Azure Data Catalog common scenarios

This article presents common scenarios where Azure Data Catalog can help your organization get more value from its existing data sources.

Scenario 1: Registration of central data sources

Organizations often have many high-value data sources. These data sources include line-of-business, online transaction processing (OLTP) systems, data warehouses, and business intelligence/analytics databases. The number of systems, and the overlap between them, typically grows over time as business needs evolve and the business itself evolves through, for example, mergers and acquisitions.

It can be difficult for organization members to know where to locate the data within these data sources. Questions like the following are all too common:

  • Of the three HR systems used within the company, which should I use to create this type of report?
  • Where should I go to get the certified sales numbers for the fiscal year that just ended?
  • Who should I ask, or what is the process I should use to get access to the data warehouse?
  • I don’t know if these numbers are right. Who can I ask for insight on how this data is supposed to be used before I share this dashboard with my team?

To these and other questions, Azure Data Catalog can provide answers. The central, high-value, IT-managed data sources that are used across organizations are often the logical starting point for populating the catalog. Although any user can register a data source, having the catalog kick-started with the data sources that are most likely to provide value to the largest number of users helps drive adoption and use of the system.

If you are getting started with Azure Data Catalog, identifying and registering key data sources that are used by many different teams of data consumers can be your first step to success.

This scenario also presents an opportunity to annotate the high-value data sources to make them easier to understand and access. One key aspect of this effort is to include information on how users can request access to the data source. With Azure Data Catalog, you can provide the email address of the user or team that's responsible for controlling data-source access, links to existing tools or documentation, or free text that describes the access-request process. This information helps members who discover registered data sources but who do not yet have permissions to access the data to easily request access by using the processes that are defined and controlled by the data-source owners.

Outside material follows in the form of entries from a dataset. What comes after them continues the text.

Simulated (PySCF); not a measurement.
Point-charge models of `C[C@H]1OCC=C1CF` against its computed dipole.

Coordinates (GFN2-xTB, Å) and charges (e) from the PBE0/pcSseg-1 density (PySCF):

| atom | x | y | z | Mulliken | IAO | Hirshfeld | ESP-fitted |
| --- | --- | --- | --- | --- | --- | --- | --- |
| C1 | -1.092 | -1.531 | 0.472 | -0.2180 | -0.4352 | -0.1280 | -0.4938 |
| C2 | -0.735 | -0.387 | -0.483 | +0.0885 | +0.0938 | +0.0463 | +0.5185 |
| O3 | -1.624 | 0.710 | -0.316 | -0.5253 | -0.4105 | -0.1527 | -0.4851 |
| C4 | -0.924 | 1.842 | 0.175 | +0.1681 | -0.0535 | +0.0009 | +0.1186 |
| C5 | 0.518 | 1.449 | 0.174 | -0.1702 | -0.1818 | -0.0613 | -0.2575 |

Scenario 2: Self-service business intelligence

Although traditional corporate business-intelligence solutions continue to be an invaluable part of many organizations’ data landscapes, the changing pace of business has made self-service BI more and more important. By using self-service BI, information workers and analysts can create their own reports, workbooks, and dashboards without relying on a central IT team or being restricted by that IT team’s schedule and availability.

In self-service BI scenarios, users commonly combine data from multiple sources, many of which might not have previously been used for BI and analysis. Although some of these data sources might already be known, it can be challenging to discover what to do to locate and evaluate potential data sources for a given task.

Traditionally, this discovery process is a manual one: analysts use their peer network connections to identify others who work with the data being sought. After a data source is found and used, the process repeats itself again for each subsequent self-service BI effort, with multiple users performing a redundant manual process of discovery.

With Azure Data Catalog, your organization can break this cycle of effort. After discovering a data source through traditional means, an analyst can register it to make it more easily discoverable by other users in the future. Although the analyst can add more value by annotating the registered data assets, this annotation does not need to take place at the same time as registration. Users can contribute over time, as their schedules permit, gradually adding value to the data sources registered in the catalog.

This organic growth of the catalog content is a natural complement to the up-front registration of central data sources. Pre-populating the catalog with data that many users will need can be a motivator for initial use and discovery. Enabling users to register and annotate additional sources can be a way to keep them and other organization members engaged.

It’s worth noting that although this scenario focuses specifically on self-service BI, the same patterns and challenges apply to large-scale corporate BI projects as well. By using Data Catalog, your organization can improve any effort that involves a manual process of data-source discovery.

Scenario 3: Capturing tribal knowledge

How do you know what data you need to do your job, and where to find that data?

If you’ve been in your job for a while, you probably just know. You’ve gone through a gradual learning process, and over time have learned about the data sources that are key to your day-to-day work.

When a new employee joins your team, how does that person know what data is required for the job, and where to find it?

Odds are, the new person comes to you with these questions.

This ongoing transfer of tribal knowledge is part of the data-source discovery process in organizations large and small. More senior and experienced team members have built up knowledge over the years, and newer team members have learned to ask them when they have questions. The most vital information often exists only in the heads of a few key people, and when those people are on vacation or leave the team, the organization suffers.

Data experts ordinarily make an effort to document their knowledge, sharing it via email or in Word documents on a team SharePoint site. Although this approach can be valuable, it introduces a new discovery problem: how do people know what documentation exists, and where to find it?

With Azure Data Catalog, your organization has a single, central location for storing and sharing this tribal knowledge, and for making it easily discoverable. In Data Catalog, your data experts can annotate data assets directly and provide links to existing documentation. When organization members use the catalog to discover a data source, they'll find not only the source itself, but also the knowledge that previously existed only in the minds of your organization's experts.